Music, Protection of Marine Life Trend on African Voices

Music, Protection of Marine Life Trend on African Voices

Globacom-sponsored African Voices on the Cable News Network (CNN) will this week feature three change makers in music and ecotourism and how their concern for the youth fan their daily engagements. 

The guests are multiple-award-winning Mwila Musonda, popularly known as Slapdee and regarded as one of the pioneers of Hip-hop in Zambia,  Mogamat Shamier Magmoet, a South African who is also the Vice Chairperson of Sea The Bigger Picture and teaches kids the importance of pollution-free oceans and Albert Ndereki, a Motswana, who deals with ecotourism under the aegis of Chobe Game Lodge to which he has dedicated more than 40 years of his life.

Magmoet fell in love with sea diving four years ago.  The sport helped him realise the threat that humans pose to the ocean and its inhabitants.  “I found out that billions of tons of waste and garbage end up in the oceans every year, and kill the marine and plant life,” he tells African Voices.  

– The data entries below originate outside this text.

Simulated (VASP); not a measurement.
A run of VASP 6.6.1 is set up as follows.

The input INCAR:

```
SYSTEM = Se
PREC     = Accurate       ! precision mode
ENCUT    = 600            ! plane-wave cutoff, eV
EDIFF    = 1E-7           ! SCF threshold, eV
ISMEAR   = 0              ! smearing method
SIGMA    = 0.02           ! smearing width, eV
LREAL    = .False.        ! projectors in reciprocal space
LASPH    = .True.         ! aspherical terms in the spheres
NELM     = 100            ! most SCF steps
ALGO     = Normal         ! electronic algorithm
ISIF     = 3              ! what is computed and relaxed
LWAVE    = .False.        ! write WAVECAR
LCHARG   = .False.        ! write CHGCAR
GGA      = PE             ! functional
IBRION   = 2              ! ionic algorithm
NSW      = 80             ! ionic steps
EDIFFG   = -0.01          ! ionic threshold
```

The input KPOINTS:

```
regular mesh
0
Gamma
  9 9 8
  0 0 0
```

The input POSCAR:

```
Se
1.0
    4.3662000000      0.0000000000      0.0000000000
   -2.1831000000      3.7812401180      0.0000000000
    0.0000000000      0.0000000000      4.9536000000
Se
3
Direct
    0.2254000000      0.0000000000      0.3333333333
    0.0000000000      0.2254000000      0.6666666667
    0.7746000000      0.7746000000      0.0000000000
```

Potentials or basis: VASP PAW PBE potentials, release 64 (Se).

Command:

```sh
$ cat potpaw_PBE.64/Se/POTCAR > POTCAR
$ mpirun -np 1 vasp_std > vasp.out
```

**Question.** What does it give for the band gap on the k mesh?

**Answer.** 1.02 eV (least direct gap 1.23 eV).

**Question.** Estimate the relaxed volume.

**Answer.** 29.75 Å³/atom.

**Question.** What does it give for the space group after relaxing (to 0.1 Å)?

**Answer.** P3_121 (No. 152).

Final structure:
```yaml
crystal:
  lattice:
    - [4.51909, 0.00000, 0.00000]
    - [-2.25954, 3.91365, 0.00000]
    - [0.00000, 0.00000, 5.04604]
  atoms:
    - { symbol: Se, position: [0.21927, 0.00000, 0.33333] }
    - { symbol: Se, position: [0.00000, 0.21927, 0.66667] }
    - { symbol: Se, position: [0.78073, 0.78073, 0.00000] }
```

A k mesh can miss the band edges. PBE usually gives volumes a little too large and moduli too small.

With that realisation, Magmoet started taking children from his locality to the beach regularly to educate them on the beauty of underwater, how to take care of the ocean by fighting pollution and how they could help the protection of marine life. “This way, these kids also get to see there is something better out there than gangs and crime.  The aim is to spread awareness and love to protect our dying oceans and give many kids an opportunity for better future,” he added. 

Ndereki is respected as one of the longest-serving members of the Botswana tourism industry and was one of the builders of the game lodge in 1971. Reputed as the encyclopaedia of tourism in his country, he manages the lodge’s iconic ecotourism facilities which include a bio-gas plant, massive water-treatment plants, solar-powered safari boats and a recycling plant where cans and glass bottles are crushed to make building bricks. He has successfully mentored young Motswana from the country’s local communities to be responsible and diligent while nurturing the environment through ecotourism. 

Musonda, born in 1987, is widely known by his stage name Slapdee.  His parents and only sibling died when he was young, forcing him to live with his auntie, who moved around the country working. He attended schools in Zambia, Botswana, and South Africa before moving back to Zambia where he began his career in hip hop and rap as a high school student.  

He is often regarded as one of the pioneers of Zambian Hip-hop and has won multiple awards since his debut in 2006 with “Asembe Isebenza”.  After the first successful attempt, Slapdee released four studio albums, So Che, Black na White, True Story and The Business. He is signed to the Zambian record label XYZ Entertainments, which he founded as a platform for supporting the growth of local music in his country.  

Slapdee has received nominations and awards, including the 2009 Ngoma Music Award for best hip-hop artist and the AFRIMM Award nomination(s) for Best Male (artiste) Southern Africa.  He has also clinched nine Zambian Music awards for best male and hip-hop artiste and six Sun FM Kwacha Music Awards. 

 CNN African Voices Changemakers will be aired on DSTV on Friday at 8.30 a.m. and on Saturday at 11.30 p.m., 4.30 p.m. and 7.30 p.m. Other repeat broadcasts come up on Sunday at 4.00 a.m., 8.30 a.m. and 7.30 p.m., with more repeats on Monday and Tuesday at 4.30 a.m. and 5.30 p.m. respectively.